Alberta doesn’t have to be, in the US. North America has an integrated energy market. If I needed any type of functional brain cell which I don’t, I certainly wouldn’t be able to get it from you.

MarkW
Reply to  David Middleton
October 9, 2019 7:31 am

David, I thought he was saying that if we permit the companies to sell that gas to foreigners, that would increase demand and hence prices. Which would be bad for consumers.

It’s your classic, seal the borders isolationism.

doug
Reply to  Rob
October 8, 2019 10:06 pm

Rob. check out the number of LNG plants coming online world wide, It is entirely possible the “integrated energy market” has some supply elsewhere and those dometic prices won’t bump up much.

lance
October 8, 2019 5:27 pm

Meanwhile, Prince DumbAss in Ottawa says Canada will be off fossil fuels by 2050….except the elites…

Beta Blocker
October 8, 2019 5:34 pm

Could paying $5 for a gallon of gasoline support CO2 direct air capture for conversion to liquid carbon fuels? See this article from Forbes:

Carbon Engineering – Taking CO2 Right Out Of The Air To Make Gasoline

https://www.forbes.com/sites/jamesconca/2019/10/08/carbon-engineering-taking-co2-right-out-of-the-air-to-make-gasoline/

From its pilot plant in Squamish, British Columbia, Carbon Engineering has successfully developed and demonstrated its technologies and has been removing CO2 from the atmosphere since 2015 and converting it into fuels since 2017.
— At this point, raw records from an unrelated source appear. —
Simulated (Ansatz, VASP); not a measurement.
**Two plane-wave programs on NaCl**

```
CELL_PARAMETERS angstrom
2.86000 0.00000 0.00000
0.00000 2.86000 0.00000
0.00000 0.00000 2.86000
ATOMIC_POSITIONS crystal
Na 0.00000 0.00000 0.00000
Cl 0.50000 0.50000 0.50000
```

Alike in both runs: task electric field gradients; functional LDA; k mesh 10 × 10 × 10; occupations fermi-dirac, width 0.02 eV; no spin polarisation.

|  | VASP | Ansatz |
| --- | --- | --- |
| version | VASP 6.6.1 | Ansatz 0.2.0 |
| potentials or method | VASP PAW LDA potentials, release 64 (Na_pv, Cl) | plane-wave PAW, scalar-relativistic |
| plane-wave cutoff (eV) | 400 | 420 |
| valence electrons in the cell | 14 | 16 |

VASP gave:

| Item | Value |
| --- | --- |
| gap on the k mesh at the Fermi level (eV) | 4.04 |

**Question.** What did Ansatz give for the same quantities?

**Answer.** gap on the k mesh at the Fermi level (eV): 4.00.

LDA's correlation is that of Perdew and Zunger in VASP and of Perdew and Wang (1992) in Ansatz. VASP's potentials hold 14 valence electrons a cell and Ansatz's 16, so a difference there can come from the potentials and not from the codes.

This technology is not fringe, but is supported by Bill Gates, Canadian Natural Resources Limited, Occidental Petroleum and Chevron, among others.

Presently, Carbon Engineering’s Direct Air Capture system can remove a ton of CO2 from the air for about $100. Individual systems would be set to capture about a million tons of CO2 per year, requiring some tens of thousands of systems to keep up with global emissions and reduce atmospheric CO2 to normal levels by 2040.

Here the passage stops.